You’re looking at beer man Chris Surrusco and Chef Teddy Folkman back in 2007 inside Granville Moore’s on H Street NE. The bar known best for its Belgian beer, mussels, frites, and dark corners for conversation will celebrate its 10-year anniversary Aug. 3.
The duo in the throwback photo recently reunited at the restaurant—Folkman full-time in the kitchen and Surrusco part-time while he still brews beer at Denizens Brewing Co.
The big birthday has Folkman reminiscing. “[Owner] Joe Englert had this idea to open a Belgian restaurant in the area and make it look like it had been there for 50 years,” he says. “So when people eventually came to H Street, it would look like a dingy, dive bar that’s been there forever.”
Folkman says 75 percent of storefronts were boarded up and abandoned from 4th to 14th Streets when he plated his first pot of mussels. He lists his 2007 contemporaries: Cluck-U Chicken, Palace of Wonders, The Pug, The Argonaut, Rock & Roll Hotel, H Street Martini Lounge, Red and Black,Horace & Dickie’s, Tony’s Breakfast and dueling Chinese take-out and fried chicken joints he calls “Good Danny’s” and “Bad Danny’s.”
“Everybody was tight back then,” Folkman recalls. “We knew that we weren’t in competition with each other. We were in competition with other neighborhoods.”
Anytime a new restaurant debuted, they would welcome them into what Folkman jokingly calls the “H Street Mafia.” Industry pros in the neighborhood would provide newcomers with a helpful list that included names of reliable contractors and contact information for dishwashers should an employee call out or not show up. The list still exists, most recently shared with Swiss restaurant Stable when it opened in April.

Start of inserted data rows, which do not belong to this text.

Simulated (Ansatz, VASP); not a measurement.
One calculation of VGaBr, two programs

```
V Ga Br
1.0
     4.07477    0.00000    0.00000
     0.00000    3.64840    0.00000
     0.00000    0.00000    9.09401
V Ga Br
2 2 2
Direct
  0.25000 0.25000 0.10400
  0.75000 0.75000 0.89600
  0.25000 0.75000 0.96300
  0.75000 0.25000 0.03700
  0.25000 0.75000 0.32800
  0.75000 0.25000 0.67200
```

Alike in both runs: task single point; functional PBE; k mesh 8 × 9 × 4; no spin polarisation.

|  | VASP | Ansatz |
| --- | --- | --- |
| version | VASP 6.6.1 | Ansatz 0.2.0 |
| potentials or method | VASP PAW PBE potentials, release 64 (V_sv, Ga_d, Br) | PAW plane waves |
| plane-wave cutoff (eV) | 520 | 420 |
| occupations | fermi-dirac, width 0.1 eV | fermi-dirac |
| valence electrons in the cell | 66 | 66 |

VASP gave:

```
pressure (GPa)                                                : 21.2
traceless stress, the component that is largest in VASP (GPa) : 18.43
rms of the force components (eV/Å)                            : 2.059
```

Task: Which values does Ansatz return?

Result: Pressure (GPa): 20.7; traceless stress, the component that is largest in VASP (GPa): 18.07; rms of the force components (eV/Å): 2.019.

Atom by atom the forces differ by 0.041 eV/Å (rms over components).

The 2007 clientele was limited to the neighborhood for the first couple months until the fall, when people started filing in from all over. Folkman says the big draw was their selection of Belgian beer because those brews weren’t as accessible as they are now.
“Then our food started taking off,” Folkman says. “We were serving foie gras, bison tartare, and escargot in 2007 on H Street. And it sold!” It helped that the bar got a boost from being featured on Food Network.
Only two dishes have been on the menu the entire lifespan of the watering hole: the blue cheese mussels and the bison burger. Folkman says the blue cheese mussels started out as an “I dare you to try it” dish, the thought being that crumbly, funky cheese and seafood aren’t good bedfellows.
But those two crave-worthy dishes alone aren’t what has kept Granville Moore’s going. “It all had to do with the staff,” Folkman says. “You can have amazing food and an amazing beverage selection, but if the people serving it aren’t loving it and they’re not into it, it just ruins it. That’s the secret of our longevity.”
In honor of their anniversary, Granville Moore’s is returning to its roots. “We realized six months ago when we were doing all sorts of stuff that it was time to go back to what we do best: mussels, fries, and beer,” Folkman says. “A lot of changes in the neighborhood made us change ourselves, but it wasn’t for the better. Now we’re getting back to what’s good.”
Folkman’s current menu highlights some of the most popular items throughout the years, including a brisket steak and cheese, asparagus soup with porcini mushrooms, and a mussel preparation with coconut milk, tomatoes, chipotle, and lime. Meanwhile, new beer monger Brendan Kilroy has recently added Belgian-style American craft beers from breweries such as Ommegang, North Coast, and Unibroue, as well as a more robust local beer lineup.
Note that in celebration, mussels will be $10 a bowl from Aug. 3-10.